So What is the Problem?

Psychological Problems

The problem is that the participant is a human being – not a solution in a Petrie dish or a crash dummy or even a plant. As researchers, we want the participant to be paying attention to the events we have arranged, noticing the manipulation and responding to it, and taking the measures seriously. We want the sequence of events to capture the participant’s attention and to unfold naturally, and the measures to seem natural and appropriate in the context of the participant’s experience. We want the participant to respond spontaneously, not to step outside the experimental context and wonder why the experimenter decided to include some particular task or question (Ellsworth and Gonzalez, 2003; Aronson, 2010; Ellsworth, 2010). But our participants are sentient, thinking, self-conscious human beings, trying to make sense of the events that they encounter and reacting to them as events. We may think of our manipulation check as a measure, but in many cases it is not simply a measure, but also a new event for the participant.

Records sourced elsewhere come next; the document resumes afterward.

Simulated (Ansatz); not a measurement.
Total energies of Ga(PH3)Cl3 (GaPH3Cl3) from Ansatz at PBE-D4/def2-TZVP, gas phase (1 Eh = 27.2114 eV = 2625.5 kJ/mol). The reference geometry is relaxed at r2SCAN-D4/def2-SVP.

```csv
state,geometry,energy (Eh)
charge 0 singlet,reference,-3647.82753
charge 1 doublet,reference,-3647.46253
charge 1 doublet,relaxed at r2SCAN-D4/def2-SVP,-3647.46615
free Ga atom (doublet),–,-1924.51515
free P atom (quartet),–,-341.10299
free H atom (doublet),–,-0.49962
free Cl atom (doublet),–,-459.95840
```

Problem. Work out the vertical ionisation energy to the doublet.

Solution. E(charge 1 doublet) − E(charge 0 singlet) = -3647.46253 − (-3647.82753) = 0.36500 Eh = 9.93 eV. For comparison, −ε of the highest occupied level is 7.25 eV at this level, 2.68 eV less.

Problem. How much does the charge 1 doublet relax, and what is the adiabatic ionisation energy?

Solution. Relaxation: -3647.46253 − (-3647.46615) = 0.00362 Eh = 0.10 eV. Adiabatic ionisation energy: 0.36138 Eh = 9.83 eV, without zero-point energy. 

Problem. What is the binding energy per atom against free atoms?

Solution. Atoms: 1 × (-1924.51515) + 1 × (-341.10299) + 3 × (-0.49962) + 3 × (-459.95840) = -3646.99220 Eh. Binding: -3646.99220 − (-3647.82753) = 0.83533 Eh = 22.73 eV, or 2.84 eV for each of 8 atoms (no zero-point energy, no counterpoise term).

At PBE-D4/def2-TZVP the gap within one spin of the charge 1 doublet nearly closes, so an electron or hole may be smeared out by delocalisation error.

We want the participant to attend closely to the manipulation, but not to the manipulation check, but what we call a manipulation check could also be a manipulation. The participant may be watching someone suffer, or absorbed in making smart choices in a competitive game, or trying to come up with a presentation that won’t sound dumb in the Trier Social Stress test, and then suddenly the flow of events is interrupted. The experimenter now wants some ratings of compassion or hostility or anxiety, or asks the participant to spit into a test tube. These questions or saliva samples are not just measures, but events that happen to the participants, and responses to the dependent variable we care about can be changed by the experience of responding to a manipulation check. There is no reason to believe that a person who watches another person suffering is psychologically the same as a person who watches another person suffering and then fills out a bunch of scales designed to measure compassion. For example, the focus of attention may change from a concern with the other person to a concern with oneself. There is no reason to believe that a person who is caught up in trying to win is psychologically the same as a person who was trying to win but now answers a series of questions designed to measure hostility. Again, the focus of attention has changed, and now the person may have to reconsider the motives for competition. Cortisol levels may be elevated by the anticipation of the disgusting experience of spitting in public. A manipulation check may be able to tell us what the participant was feeling or thinking right before the manipulation check, provided that the participant is able and willing to tell us. It is quite possible that it can tell us nothing at all about what the participant was feeling or thinking right after the manipulation check, and those are the feelings and thoughts that we think will predict the dependent variable.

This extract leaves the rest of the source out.